Why Cities Approve One Project and Deny Another That Looks Identical on Paper
ASK:
Why would a city approve a 200-unit apartment project on one site but deny a 200-unit project across the street?
ANSWER:
Cities do not approve or deny projects based on unit count alone. Even when two projects appear identical at a high level, the underlying entitlement framework can be very different.
It is common for developers to look at a nearby approval and assume a similar outcome is likely. In reality, small differences in zoning, lot configuration, adopted plans, and entitlement requirements often lead to very different results.
Two parcels across the street from each other may sit in different zoning districts. One may allow multifamily by right, while the other requires variances, conditional use permits, or rezoning. That distinction alone changes the approval path, level of discretion, and political exposure of the project.
Physical site constraints also matter. Lot width, depth, slope, access points, and adjacency conditions affect setbacks, building envelopes, parking layouts, fire access, and circulation. A design that works on one parcel may violate code or require multiple exceptions on another.
Adopted plans play a significant role as well. General plans, specific plans, corridor studies, and future area plans often include parcel-level guidance that is not obvious from zoning alone. One site may align cleanly with an adopted plan, while another conflicts with long-term policy goals for height, density, land use mix, or transitions to surrounding neighborhoods.
Aesthetics and design compatibility are also evaluated differently depending on context. A building that fits well next to commercial uses may be viewed as incompatible next to single-family homes, even at the same density. That difference affects findings, conditions, and public response.
At I&D Consulting, we help clients understand approvals through this full lens. We analyze zoning and entitlement requirements, physical constraints, applicable plans, and discretionary triggers before assumptions are made based on nearby projects. What matters is not what was approved nearby, but why it was approved.
Different parcels create different entitlement realities. Understanding those distinctions early is the difference between a smooth approval and a stalled or denied project.
KEY TAKEAWAYS:
- Similar projects can have very different entitlement paths
• Zoning, setbacks, and variances materially affect approvals
• Physical site constraints influence feasibility and design
• Adopted plans and policy context often drive outcomes
People Also Ask
1) If a project was approved nearby, does that set a precedent?

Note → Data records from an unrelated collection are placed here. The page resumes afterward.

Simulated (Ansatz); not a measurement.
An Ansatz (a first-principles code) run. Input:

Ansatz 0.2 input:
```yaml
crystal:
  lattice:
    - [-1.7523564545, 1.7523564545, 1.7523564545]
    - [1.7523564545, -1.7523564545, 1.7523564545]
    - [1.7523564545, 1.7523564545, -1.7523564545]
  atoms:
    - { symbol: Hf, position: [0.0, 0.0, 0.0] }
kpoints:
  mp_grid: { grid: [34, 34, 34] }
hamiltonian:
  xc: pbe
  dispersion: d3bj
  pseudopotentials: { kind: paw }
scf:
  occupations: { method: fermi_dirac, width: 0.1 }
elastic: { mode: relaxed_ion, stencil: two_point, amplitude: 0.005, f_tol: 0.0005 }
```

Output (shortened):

Not necessarily. Approvals are site-specific and based on zoning, physical conditions, and adopted plans applicable to that parcel.
2) Why do variances make approvals harder?
Variances introduce discretion and require additional findings. They increase scrutiny and political exposure compared to by-right projects.
3) How can developers predict approval outcomes more accurately?
By analyzing zoning, site constraints, applicable plans, and entitlement requirements early, rather than relying on nearby approvals as proxies.